Wednesday, February 4, 2009

Heart Whispers

Four a.m. I've just calmed a frightened little one. He sleeps peacefully now. I, however, am wide awake. With wakefulness my heart is flooded with troubled, anxious thoughts.

Growing up is hard, there is no denying it, but no one warned me about the heaviness a mother's heart feels as she watches her own children encounter growing pains. Night fears are easily soothed away, other struggles... well, not so much.

I sit in the dark, unable to sleep. I am shadowed with anxiousness... and a lack of faith. I begin to confide in Him, the One who calls me by name.

As the eastern sun peeks over the rooftops and treetops, as golden rays gently shine through morning windows He begins to whisper to my heart. In love He reminds me...
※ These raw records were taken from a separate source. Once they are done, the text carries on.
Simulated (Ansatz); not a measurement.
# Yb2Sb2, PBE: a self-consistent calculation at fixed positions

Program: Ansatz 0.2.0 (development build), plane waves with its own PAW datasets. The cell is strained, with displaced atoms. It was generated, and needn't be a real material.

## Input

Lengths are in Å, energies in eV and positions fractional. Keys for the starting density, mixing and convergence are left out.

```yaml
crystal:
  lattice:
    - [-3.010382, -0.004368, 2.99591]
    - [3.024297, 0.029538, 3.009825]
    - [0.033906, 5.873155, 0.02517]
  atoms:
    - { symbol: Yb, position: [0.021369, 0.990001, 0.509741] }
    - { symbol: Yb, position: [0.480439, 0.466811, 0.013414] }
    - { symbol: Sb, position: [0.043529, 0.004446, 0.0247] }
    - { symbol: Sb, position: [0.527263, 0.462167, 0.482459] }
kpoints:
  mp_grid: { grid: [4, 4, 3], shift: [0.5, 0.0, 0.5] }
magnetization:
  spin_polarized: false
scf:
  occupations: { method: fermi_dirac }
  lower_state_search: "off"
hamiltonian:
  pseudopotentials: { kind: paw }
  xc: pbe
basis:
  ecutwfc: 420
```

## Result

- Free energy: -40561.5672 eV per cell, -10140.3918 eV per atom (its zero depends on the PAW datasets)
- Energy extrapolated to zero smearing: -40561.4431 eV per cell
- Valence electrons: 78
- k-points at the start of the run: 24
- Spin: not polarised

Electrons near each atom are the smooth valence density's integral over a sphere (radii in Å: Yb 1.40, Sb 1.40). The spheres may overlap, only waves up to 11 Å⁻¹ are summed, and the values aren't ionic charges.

...that He is faithful and true
...that He loves my boys more deeply than I do
...that He designed them with a purpose and plan
...that He holds them in the palm of His hand
...that He is close to those who are crushed in spirit
...that He remembers

His whisper enlivens and soothes my weary, worrisome mother-heart. Indeed, His compassions are new every morning.

As the day dawns I sense His presence and I move forward in faith to embrace this good day, praying that I will be ever sensitive to listen to the ever present Spirit.